Much of the structuring we have described would be needed, or at least beneficial, even if the software used blocking synchronization. For instance, TSM has a strong set of benefits as well as contributing to the other techniques for minimizing contention and reducing the window of inconsistency.
We have found that the programming complexity of non-blocking synchronization is similar to conventional blocking synchronization. This differs from the experience of programmers using CAS-only systems. DCAS plays a significant part in the complexity reduction. Using the crude metric of lines of code, a CAS implementation (Valois) of concurrent insertion/deletion from a linked list requires 110 lines, while the corresponding DCAS implementation requires 38 (a non-concurrent DCAS implementation takes 25). The CAS-only implementation of a FIFO queue described in [18] requires 37 lines, our DCAS version only 24. The DCAS versions are correspondingly simpler to understand and to informally verify as correct. In many cases, using DCAS, the translation from a well-understood blocking implementation to a non-blocking one is straightforward. In the simple case described in Figure 2, the initial read of the version number replaces acquiring the lock and the DCAS replaces releasing the lock.
In fact, version numbers are analogous to locks in many ways. A version number has a scope over some shared data structure and controls contention on that data structure just like a lock. The scope of the version number should be chosen so that the degree of concurrency is balanced by the synchronization costs. (The degree of concurrency is usually bounded by memory contention concerns in any case). Deciding the scope of a version number is similar to deciding on the granularity of locking: the finer the granularity the more concurrency but the higher the costs incurred. However, a version number is only modified if the data structure is modified whereas a lock is always changed. Given the frequency of read-only operations and the costs of writeback of dirty cache lines, using read-only synchronization for read-only operations is attractive. Finally, version numbers count the number of times that a data structure is modified over time, a useful and sometimes necessary statistic.

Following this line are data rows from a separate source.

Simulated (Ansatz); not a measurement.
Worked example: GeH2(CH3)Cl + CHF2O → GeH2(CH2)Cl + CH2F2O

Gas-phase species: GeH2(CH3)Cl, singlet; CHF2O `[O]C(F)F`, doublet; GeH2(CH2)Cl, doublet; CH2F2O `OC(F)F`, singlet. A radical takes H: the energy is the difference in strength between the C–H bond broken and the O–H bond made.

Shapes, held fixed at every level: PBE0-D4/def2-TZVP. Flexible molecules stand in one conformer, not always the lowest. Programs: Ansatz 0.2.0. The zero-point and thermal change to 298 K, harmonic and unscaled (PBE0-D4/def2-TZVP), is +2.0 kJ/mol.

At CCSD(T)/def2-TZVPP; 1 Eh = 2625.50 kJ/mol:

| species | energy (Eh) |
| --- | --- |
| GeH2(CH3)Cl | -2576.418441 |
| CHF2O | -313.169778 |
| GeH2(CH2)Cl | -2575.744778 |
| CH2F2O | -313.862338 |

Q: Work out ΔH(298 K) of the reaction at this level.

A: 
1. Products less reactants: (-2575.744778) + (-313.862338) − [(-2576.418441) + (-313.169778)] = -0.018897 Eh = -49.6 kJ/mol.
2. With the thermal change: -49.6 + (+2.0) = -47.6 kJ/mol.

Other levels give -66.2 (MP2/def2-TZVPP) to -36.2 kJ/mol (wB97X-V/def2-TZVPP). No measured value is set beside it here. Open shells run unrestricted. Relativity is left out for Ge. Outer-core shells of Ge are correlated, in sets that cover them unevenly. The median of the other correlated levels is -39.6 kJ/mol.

Finally, the overall system complexity using blocking synchronization appears to be higher, given the code required to get around the problems it introduces compared to non-blocking synchronization. In particular, special coding is required for signal handlers to avoid deadlock. Special mechanisms in the thread scheduler are required to avoid the priority inversion that locks can produce. And, additional code complexity is required to achieve reliable operation when a thread can be terminated at a random time. For example, some operations may have to be implemented in a separate server process.
A primary concern with non-blocking synchronization is excessive retries because of contending operations. However, our structuring has reduced the probability of contention and the conditional load mechanism described in the next section can be used to achieve behavior similar to lock-based synchronization.